Obviously I have an attraction to crazy quixotic blogging projects*, but I have to take my hat off to Laura Hudson and Leigh Walton, who are planning to blog EVERY ISSUE OF CEREBUS. On the one hand, there are ‘only’ 300 of ’em. On the other…. well, NO SPOILAZ, but there are sections of the story I’ll be interested to see how they handle. Currently, of course, they’re still on the early funny stuff (except before it was funny).
*By the way, I recently found a blog taking up where Mike Daddino’s US-equivalent-of-Popular project left off, but I’ve completely lost the URL. It was called “No Tape Errors” or something similar. If this is your thing (or if you know whose it is!) get in touch so I can link it!
http://bestpicturederby.blogspot.com/
Blogging every Oscar Best Picture nominee – Pete this is something I know you’ve threatened to do on occasion.
Yes it is, but it was as some sort of riposte to Popular, and I don’t see it throwing up films that are even that much of their time, let alone interesting. There are loads of great Oscar winners, but it rarely corresponds to what has become the canon. It would also all be American.

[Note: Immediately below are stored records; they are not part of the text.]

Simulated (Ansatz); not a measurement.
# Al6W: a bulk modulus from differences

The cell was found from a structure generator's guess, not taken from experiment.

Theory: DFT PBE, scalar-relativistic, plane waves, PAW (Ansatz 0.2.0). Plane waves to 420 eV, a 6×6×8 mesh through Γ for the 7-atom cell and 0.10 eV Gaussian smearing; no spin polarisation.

I have another project lingering, but I am seeing if I can just up my posting rate at the moment with a couple of short runs and then head for the big one (it strikes me that the Top 100 films from 2003 is now six years out of date and should be redone in a new scientific manner).
As the man who nominated the #1 way back then (was it really 2003?) I want to be involved again, and I hope the method is every bit as scientific.
Science has come on in leaps and bounds since then, so i daresay it will be even more scientific, and yes martin, you would have to be in the mix.
I would also be fairly interested!
Speaking of crazy quixotic blogging, have you come across this guy who’s reading every prog of 2000AD?
http://progslog.blogspot.com/
*GASP* although it looks like only every copy that he has – some patchiness at the beginning i notice.
Nah, he reads em all, just doesn’t blog every single issue.
Unlike everyone else, I thought Cerebus was great from the word go, though I did read the early issues after the later ones.